The Freedom Caucus has signaled its unyielding dissatisfaction with this latest piece of GOP “compromise.” According to Raul Labrador (R-Idaho), one of the staunchest members of the Freedom Caucus, attempts to work with GOP House leadership on the budget have gone nowhere. “We want to help with the process, we want to have a budget,” Labrador said, “[but] we want to have a budget that complies with what we promised the American people. The budget right now … does not take into reality how the American people feel.”

With the primary election of yet another Tea Party-supported insurgent, businessman and former Army Ranger Warren Davidson, to the GOP ballot slot vacated by John Boehner, the GOP voting base continues to send a powerful signal of zero tolerance for more politics as usual. Davidson was elected out of a field of 15 GOP candidates that included a couple of state lawmakers, and will in all likelihood go on to win Boehner’s seat against his Democratic opponent in the heavily Republican district.

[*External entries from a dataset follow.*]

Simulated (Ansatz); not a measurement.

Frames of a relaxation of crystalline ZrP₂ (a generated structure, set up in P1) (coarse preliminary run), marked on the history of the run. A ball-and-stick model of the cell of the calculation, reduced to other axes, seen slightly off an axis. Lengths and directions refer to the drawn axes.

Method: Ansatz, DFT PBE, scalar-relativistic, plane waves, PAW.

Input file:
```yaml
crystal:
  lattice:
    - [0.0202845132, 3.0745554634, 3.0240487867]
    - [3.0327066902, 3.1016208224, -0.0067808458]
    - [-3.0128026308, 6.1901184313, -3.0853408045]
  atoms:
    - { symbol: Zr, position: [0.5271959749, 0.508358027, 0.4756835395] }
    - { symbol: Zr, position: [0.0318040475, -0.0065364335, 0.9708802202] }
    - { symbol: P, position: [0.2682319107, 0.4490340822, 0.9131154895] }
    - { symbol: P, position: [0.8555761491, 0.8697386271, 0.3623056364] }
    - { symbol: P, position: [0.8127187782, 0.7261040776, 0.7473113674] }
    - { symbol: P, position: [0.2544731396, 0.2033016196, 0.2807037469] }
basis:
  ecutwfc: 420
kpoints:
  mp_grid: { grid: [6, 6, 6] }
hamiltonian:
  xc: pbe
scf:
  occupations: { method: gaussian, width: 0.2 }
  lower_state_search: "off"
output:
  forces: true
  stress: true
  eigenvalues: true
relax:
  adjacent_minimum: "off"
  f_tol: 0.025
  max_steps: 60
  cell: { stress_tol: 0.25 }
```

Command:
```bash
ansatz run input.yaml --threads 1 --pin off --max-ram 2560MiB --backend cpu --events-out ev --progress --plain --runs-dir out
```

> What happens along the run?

The voting base, in other words, has finally caught on to the confidence game the GOP has played for decades. The excuses — compromise, fear of a government shutdown, and all the rest — that Republicans have been using for camouflage no longer have the power to awe. And the tectonic event that is the Trump campaign only underscores the fury of the long put-upon grassroots masses.

If Republicans want to have any hope of salvaging their tattered reputation as deficit hawks and champions of smaller government, there’s no time like the present to change their ways.